Biased Broadcasting Corp



One of the few things I will miss about Australia is not having the BBC to kick around any more. But there is hope. First, I find that Houston's PBS station carries BBC World News (which is what I got in Oz) at 5pm, and secondly, there's a BBC watch blog.


As far as I can tell there's only one post on it, but it's good enough for a start.


Man, the Beeb. Possibly less biased than Fox News, but not by much (er, no, much as I enjoy Fox---I especially enjoyed it in Australia, as a little slice of America in my living room---they are not "fair and balanced"; at least, they're not balanced). The Fox News people shout a lot (I used to think of it as the Shouting Channel), but you don't have to talk loud to be biased. Distortion is still distortion if it's issued in calm tones and plummy accents.


The BBC anchors reporting from Pestholistan never shrink from inserting their own biases or omitting important information, and often overplay the situation so as to milk every bit of anguish from it, just like any cheesy tabloid. This reached its nadir during their coverage of the anthrax mailings. Their anchor stood in the streets wibbling earnestly into his mike about the panic sweeping New York, while behind him---right behind him as he said this---people strolled casually hand in hand, walked their dogs, fed ice cream to their children.


I doubted this "panic" because I didn't like the thought of Americans panicking---in a headless-chicken sort of way. I can see getting carried away and dropping a badly-placed nuke---that kind of panicking---but running pointlessly in circles just didn't seem our style. And it sure didn't sound like New Yorkers. I was reduced to emailing some people back home to learn the local mood (heavy concern overcast with occasional showers of anger, but panic-free).


But even before 9/11 the Beeb irritated me. They had a report on global warming that I must have seen thirty zillion times---always coming in at the same place. The voice-over said, "Even when global warming hit George Bush's home state..." The video showed the floods in Houston resulting from tropical storm Allison last June. It was a freaking tropical storm! We're on the Gulf Coast! We get tropical storms and it floods! Oh, but that never happened before the industrial revolution. When Coronado's men came through here in the 16th century, they reported tundra, and wooly mammoths.


The Beeb has a regular feature called Earth Report. The ads for it go something like this: "One world. Our responsibility. As [something] and environmental concerns ravage our homes[...]So we all live well today---who's taking care of tomorrow?"


(As you can see, I can't remember some parts. I always meant to write it down.)

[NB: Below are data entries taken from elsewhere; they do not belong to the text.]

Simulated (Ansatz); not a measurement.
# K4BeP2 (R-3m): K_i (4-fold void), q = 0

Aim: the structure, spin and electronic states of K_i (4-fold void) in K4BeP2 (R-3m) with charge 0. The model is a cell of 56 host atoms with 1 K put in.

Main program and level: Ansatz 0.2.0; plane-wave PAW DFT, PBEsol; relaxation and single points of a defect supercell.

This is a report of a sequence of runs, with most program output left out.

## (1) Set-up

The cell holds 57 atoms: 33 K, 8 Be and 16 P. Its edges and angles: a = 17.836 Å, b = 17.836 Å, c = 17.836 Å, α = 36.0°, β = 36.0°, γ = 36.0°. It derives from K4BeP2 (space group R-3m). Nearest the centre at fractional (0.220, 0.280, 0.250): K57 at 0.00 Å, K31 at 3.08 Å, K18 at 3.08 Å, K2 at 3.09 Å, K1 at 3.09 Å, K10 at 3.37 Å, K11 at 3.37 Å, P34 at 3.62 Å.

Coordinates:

No alarmism there at all, no sirree. Also, notice that it's the concerns that are ravaging our homes, not problems or difficulties. It'd be nice if the Beeb could find someone who could write in English. Unless they have a subversive mole who wants to imply that it's the concerns themselves which are doing the greater damage.


None of this would be worth a blog post if the BBC weren't still considered (by the uninformed) to be a bastion of fairness and accuracy.